Nok Airlines employees celebrate the reopening of Don Mueang Airport Monday.
This is not my first time in Bangkok. Nor my second or third. I first came to this amazing city back in 1966. My father was auditor for USOM (the forerunner to US AID) and Bangkok was our first post.
The airport we flew in and out of then, and the airport that greeted millions of tourists, business people, and served as the hub of Thailand's air transport network for 94 years was Don Mueang. (Confusingly, also spelled Don Muang, DonMuang or DonMueang - sometimes all on the same sign.)
Don Mueang has to be one of the oldest continuously operating airfields in the world. It opened in 1914 as a Royal Thai Air Force Base. It grew through the years as Thailand's economy and role in the world grew. Bangkok grew up around the airport, leaving no room for growth or improvement. So Airports of Thailand (AOT) built Suvarnabhumi (Swampy to locals), a new, state of the art airport in a swamp east of Bangkok.
It's a huge sprawling place. Built to accommodate 45 million passengers a year, it's already over capacity and is expected to serve more than 52 million this year. So in the spirit of "Everything old is new again" Thai authorities and looked around and saw an underused Don Mueang airport calling to it.
A few coats of paints, some new computers and Bangkok has a new airport. Today was its official grand reopening. Actually today was more like the 3rd grand reopening. It was closed in 2006 after Swampy opened and reopened in 2007 as a low cost carrier airport. Closed again in 2011 because of flooding that swept through central Thailand and inundated DMK, Don Mueang's IATA code. For a while the old airport served as a refugee center, until the refugees too were forced out by flood waters. After extensive repairs, it reopened early in 2012. Today marked its newest reopening as an international airport.

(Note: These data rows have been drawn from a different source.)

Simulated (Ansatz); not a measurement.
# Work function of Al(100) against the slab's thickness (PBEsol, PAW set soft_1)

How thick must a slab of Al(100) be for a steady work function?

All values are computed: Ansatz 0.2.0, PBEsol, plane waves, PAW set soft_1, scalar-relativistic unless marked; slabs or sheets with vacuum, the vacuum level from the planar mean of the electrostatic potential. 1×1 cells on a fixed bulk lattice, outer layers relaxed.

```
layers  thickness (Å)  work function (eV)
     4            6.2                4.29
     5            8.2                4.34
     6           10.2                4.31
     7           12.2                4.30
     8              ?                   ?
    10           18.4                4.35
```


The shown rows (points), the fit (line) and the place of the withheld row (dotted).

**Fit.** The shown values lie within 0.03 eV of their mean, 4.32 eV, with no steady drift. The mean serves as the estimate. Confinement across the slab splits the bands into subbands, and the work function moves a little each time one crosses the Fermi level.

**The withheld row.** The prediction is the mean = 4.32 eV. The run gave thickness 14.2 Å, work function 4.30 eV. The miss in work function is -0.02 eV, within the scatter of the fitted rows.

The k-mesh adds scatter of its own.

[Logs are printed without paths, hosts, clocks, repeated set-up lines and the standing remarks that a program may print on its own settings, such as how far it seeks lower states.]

Air Asia, the largest low cost carrier in Asia (and a nice airline to fly coincidently) had a huge presence at Swampy. Over the weekend they moved all of their operations from Swampy to DMK.
Air Asia spokesmodels paraded through the terminal in outfits representing the countries Air Asia serves. Air Asia reminds me a lot of Southwest in the US. They have a certain cheekiness.
I've flown in and out DMK a couple of times recently (though not yet on this trip). I always liked it. In 2010, when I used it, things were pretty spartan.
Not many places to eat and not much to do but check in was easy and security was a breeze. Returning, bags were waiting for you when you got to the arrivals area. All in all a very nice experience.
The new DMK is very modern. Lots of shopping (this is Thailand after all - shopping is an integral part of the Thai experience), lots of food. I fly out later this month - Air Asia to Hat Yai for a series of stories I want to work on in southern Thailand. It'll be interesting to see how the new Don Mueang stacks up to the old one.